Sweep & Adaptive Search Errors | NVIDIA AIPerf Documentation

This page covers configuration and runtime errors for both grid-style parameter sweeps and adaptive (Bayesian) search. For algorithm semantics, see Bayesian-Optimization Outer Loop. For the YAML reference, see Parameter Sweeps.

Each entry quotes the literal error/warning string raised by the code today, with a source-file pointer so you can verify against main.

Grid / Zip / Scenarios Errors

1. Invalid Concurrency Value

Error Message (Pydantic, from CLI parse):

Input should be a valid integer, unable to parse string as an integer
[type=int_parsing, input_value='abc', input_type=str]

Cause: You provided a non-numeric value for --concurrency. parse_int_or_int_list calls int(s) directly, so the stdlib ValueError propagates and Pydantic wraps it as the int_parsing error above on the concurrency field.

Where it’s raised: src/aiperf/config/loader/parsing.py (parser), src/aiperf/config/flags/cli_config.py (field).

Solution:

$ # Wrong
$ aiperf --concurrency abc ...
$ 
$ # Correct
$ aiperf --concurrency 10 ...

2. Invalid Concurrency List

Error Message (stdlib, surfaced through Pydantic):

invalid literal for int() with base 10: 'abc'

Cause: One element of a comma-separated --concurrency list is not a valid integer. The list parser does [int(p) for p in parts] and the stdlib ValueError is raised on the first bad token, with no list context or position information.

Where it’s raised: src/aiperf/config/loader/parsing.py.

Solution:

$ # Wrong
$ aiperf --concurrency 10,abc,30 ...
$ 
$ # Correct
$ aiperf --concurrency 10,20,30 ...

3. Negative or Zero Concurrency Values

Error Message (Pydantic):

Input should be greater than or equal to 1
[type=greater_than_equal, input_value=-5, input_type=int]

Cause: A concurrency value is zero or negative. PhaseConfig.concurrency is constrained to ge=1, so each value is rejected individually with the standard Pydantic greater_than_equal error — there is no aggregated, position-aware message.

Where it’s raised: src/aiperf/config/phases.py.

Solution:

$ # Wrong
$ aiperf --concurrency 10,-5,30 ...
$ aiperf --concurrency 0,10,20 ...
$ 
$ # Correct
$ aiperf --concurrency 10,5,30 ...
$ aiperf --concurrency 1,10,20 ...

Why: Concurrency represents the number of in-flight requests. Zero or negative is meaningless.

4. Dashboard UI with Parameter Sweeps or Multi-Run

Error Message (late-stage, plan validation — covers both sweep and multi-run):

Dashboard UI is not supported with sweep/multi-run mode.
Please use '--ui simple' or '--ui none' instead.

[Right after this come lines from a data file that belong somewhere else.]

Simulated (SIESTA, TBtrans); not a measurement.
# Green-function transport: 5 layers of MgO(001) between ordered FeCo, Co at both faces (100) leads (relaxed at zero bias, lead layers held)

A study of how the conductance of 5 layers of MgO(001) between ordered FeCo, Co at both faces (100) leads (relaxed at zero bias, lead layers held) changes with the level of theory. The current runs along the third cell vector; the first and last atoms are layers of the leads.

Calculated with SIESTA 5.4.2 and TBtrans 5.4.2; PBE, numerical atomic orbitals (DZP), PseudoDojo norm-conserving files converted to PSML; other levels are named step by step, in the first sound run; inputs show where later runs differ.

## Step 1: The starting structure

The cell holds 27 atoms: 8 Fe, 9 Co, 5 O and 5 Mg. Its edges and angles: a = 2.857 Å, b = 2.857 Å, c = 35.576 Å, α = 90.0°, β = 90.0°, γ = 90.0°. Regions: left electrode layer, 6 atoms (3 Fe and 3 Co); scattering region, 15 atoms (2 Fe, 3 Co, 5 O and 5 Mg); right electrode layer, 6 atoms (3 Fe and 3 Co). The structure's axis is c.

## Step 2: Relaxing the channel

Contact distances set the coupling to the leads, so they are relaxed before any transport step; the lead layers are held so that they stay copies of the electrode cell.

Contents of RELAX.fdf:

Where it’s raised: src/aiperf/cli_runner.py (_validate_multi_benchmark_plan).

Earlier sweep-only message (fires first when --ui dashboard is explicitly set on a sweep config):

Dashboard UI is incompatible with parameter sweeps; sweep results would
overwrite each other in the live console. Use --ui simple or --ui none
with --concurrency <list> / any sweep configuration.

Where it’s raised: src/aiperf/config/config.py (validate_sweep_no_dashboard_ui, model-validator). Only triggers when runtime.ui is explicitly set by the user and a sweep is configured; multi-run alone does not trip this early check.

Cause: The dashboard UI requires exclusive terminal control and would overwrite itself between sequential runs.

Solution:

$ # Wrong - sweep
$ aiperf --concurrency 10,20,30 --ui dashboard ...
$ 
$ # Wrong - multi-run
$ aiperf --num-profile-runs 5 --ui dashboard ...
$ 
$ # Correct
$ aiperf --concurrency 10,20,30 --ui simple ...
$ aiperf --num-profile-runs 5    --ui none   ...

5. Invalid Cooldown Duration

CLI path (Pydantic, fires first):

Input should be greater than or equal to 0
[type=greater_than_equal, input_value=-10.0, input_type=float]

--parameter-sweep-cooldown-seconds has Field(ge=0), so any negative value is rejected at config-parse time before the strategy ever sees it.

Where it’s raised: src/aiperf/config/flags/cli_config.py.

Programmatic path (FixedTrialsStrategy direct construction):

Invalid cooldown_seconds: -10. Must be non-negative.

Where it’s raised: src/aiperf/orchestrator/strategies.py.

Solution:

$ # Wrong
$ aiperf --concurrency 10,20,30 --parameter-sweep-cooldown-seconds -10 ...
$ 
$ # Correct - no cooldown
$ aiperf --concurrency 10,20,30 --parameter-sweep-cooldown-seconds 0 ...
$ 
$ # Or - positive cooldown
$ aiperf --concurrency 10,20,30 --parameter-sweep-cooldown-seconds 10 ...

6. Empty Sweep-Block Value List

Error Message (grid sweep):

grid sweep parameter '<path>': value list must be non-empty.

Error Message (zip sweep):

zip sweep parameter '<path>': value list must be non-empty.

Cause: A sweep block (in a YAML config) declared a parameter with an empty values: list. This applies to YAML-defined sweeps only; the magic-list CLI path (e.g. --concurrency 10,20,30) collapses --concurrency "" to None and never enters this sweep-block code, so there is no CLI-side trigger for these messages.

Where it’s raised: src/aiperf/config/sweep/expand.py (grid), src/aiperf/config/sweep/expand.py (zip).

7. Insufficient Successful Runs for Aggregation

Warning Message (sweep mode, per-variation):

Skipping per-variation aggregate for '<variation_label>': 0 successful runs.

Where it’s raised: src/aiperf/cli_runner/_sweep_aggregate.py.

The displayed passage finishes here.